In 2025, Rigol Technologies chose Hong Kong as its fundraising destination. However, as of the end of Q1, the company's broad money funds totaled 2.223 billion yuan. Even excluding approximately 350 million yuan in unused funds from fundraising projects, Rigol Technologies still has nearly 1.9 billion yuan in cash, appearing "not short of money." Moreover, with an asset-liability ratio of only 17.2% and interest-bearing debt of around 400 million yuan, the comprehensive net cash position remains around 1.5 billion yuan. Additionally, the company plans to use up to 780 million yuan in cash for wealth management, making the necessity of Hong Kong fundraising questionable.
**Frequent Fundraising and Capital Operations: High-Premium Acquisitions Facilitate Stock Incentive Realization**
According to information, Rigol Technologies focuses on independent R&D, localization, and industrialization of general electronic measurement instruments from basic chip and algorithm design to customer application-oriented products. In April 2022, Rigol Technologies successfully listed on the STAR Market under Guotai Junan's sponsorship, raising 1.846 billion yuan with 900 million yuan over-subscription.
Rigol Technologies' ability to over-subscribe by 900 million yuan was partly related to its high issue price. On the first trading day, Rigol Technologies closed at 39.78 yuan per share, down 34.66% from the issue price of 60.88 yuan per share. The nearly 35% first-day price decline caused heavy losses for investors who purchased at high prices.
Despite the 900 million yuan over-subscription from IPO, Rigol Technologies raised another 290 million yuan through private placement in October 2023, just 1.5 years after listing.
In 2024, Rigol Technologies continued frequent capital operations, acquiring 100% equity of Naisu Electronics through cash and share issuance, with an acquisition premium of 965.83%, including share payment consideration of 252 million yuan and supporting fund raising of 50 million yuan.
In summary, from April 2022 listing to October 2024 completion of Naisu Electronics acquisition, Rigol Technologies' cumulative equity fundraising reached 2.438 billion yuan (including acquisition-related private placement).
In 2025, Rigol Technologies continues aggressive capital operations. Recently, the company announced plans for Hong Kong Stock Exchange IPO fundraising to further enhance comprehensive competitiveness, improve international brand image, better utilize international capital markets, diversify financing channels, and inject strong capital momentum for global strategic deployment.

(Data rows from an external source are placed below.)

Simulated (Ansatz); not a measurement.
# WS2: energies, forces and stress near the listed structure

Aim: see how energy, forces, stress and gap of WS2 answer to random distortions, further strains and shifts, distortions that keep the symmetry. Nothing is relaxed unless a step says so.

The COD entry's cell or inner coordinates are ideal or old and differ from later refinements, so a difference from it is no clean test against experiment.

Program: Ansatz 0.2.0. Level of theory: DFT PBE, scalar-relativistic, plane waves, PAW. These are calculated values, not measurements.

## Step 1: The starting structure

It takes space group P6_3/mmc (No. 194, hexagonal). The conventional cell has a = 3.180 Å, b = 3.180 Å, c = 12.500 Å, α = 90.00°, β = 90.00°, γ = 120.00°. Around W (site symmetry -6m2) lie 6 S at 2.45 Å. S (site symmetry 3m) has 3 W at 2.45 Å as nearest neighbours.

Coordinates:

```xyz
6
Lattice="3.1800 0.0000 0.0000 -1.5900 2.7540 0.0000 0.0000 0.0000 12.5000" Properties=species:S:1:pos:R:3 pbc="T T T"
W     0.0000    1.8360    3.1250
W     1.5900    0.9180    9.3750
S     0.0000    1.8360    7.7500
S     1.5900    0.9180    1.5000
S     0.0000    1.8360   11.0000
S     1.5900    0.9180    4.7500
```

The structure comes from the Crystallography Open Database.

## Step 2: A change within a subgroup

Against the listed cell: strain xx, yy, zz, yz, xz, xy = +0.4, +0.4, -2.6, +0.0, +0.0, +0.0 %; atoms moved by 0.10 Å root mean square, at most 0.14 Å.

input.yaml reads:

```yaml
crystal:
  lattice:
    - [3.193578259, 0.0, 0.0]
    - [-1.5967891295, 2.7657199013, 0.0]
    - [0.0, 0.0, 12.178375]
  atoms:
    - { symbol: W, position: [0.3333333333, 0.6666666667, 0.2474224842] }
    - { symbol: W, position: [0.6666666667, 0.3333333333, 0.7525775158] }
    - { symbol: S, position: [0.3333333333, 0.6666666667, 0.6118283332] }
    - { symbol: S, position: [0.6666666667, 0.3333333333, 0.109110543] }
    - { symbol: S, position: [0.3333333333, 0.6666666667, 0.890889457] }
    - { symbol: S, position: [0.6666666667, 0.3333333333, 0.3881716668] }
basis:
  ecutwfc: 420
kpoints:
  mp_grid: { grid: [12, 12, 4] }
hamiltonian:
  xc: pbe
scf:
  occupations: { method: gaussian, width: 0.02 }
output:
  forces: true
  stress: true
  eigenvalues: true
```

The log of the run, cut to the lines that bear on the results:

Puzzling is that "diversifying financing channels" is one of Rigol Technologies' Hong Kong IPO fundraising purposes, yet since the 2022 A-share IPO, the company's financing channels and frequency have already been diverse and high-frequency.
Rigol Technologies' capital operations include stock incentive plans, with drafts released in both 2024 and 2025 (two independent plans with no correlation). The 2024 and 2025 stock incentive plans' company-level performance targets are: 2024, 2025, and 2026 revenue growth of no less than 30% year-over-year, and net profit growth of no less than 20%.
Notably, Rigol Technologies' stock incentive plans benefit from the company's previous high-premium acquisition. Original Naisu Electronics shareholders committed that the target company would achieve cumulative non-recurring net profit of no less than 87 million yuan over three years (2024-2026), with each year no less than 15 million yuan.
In 2024, Naisu Electronics achieved non-recurring net profit of 46.324 million yuan, up 133% from 2023's 19.8004 million yuan, doubling growth. If Naisu Electronics maintains high growth, it would significantly support Rigol Technologies' stock incentive plan realization.
Investors should note that Rigol Technologies' stock incentive plans cover over one hundred core employees and other personnel deemed necessary by the board, but specific lists were not disclosed.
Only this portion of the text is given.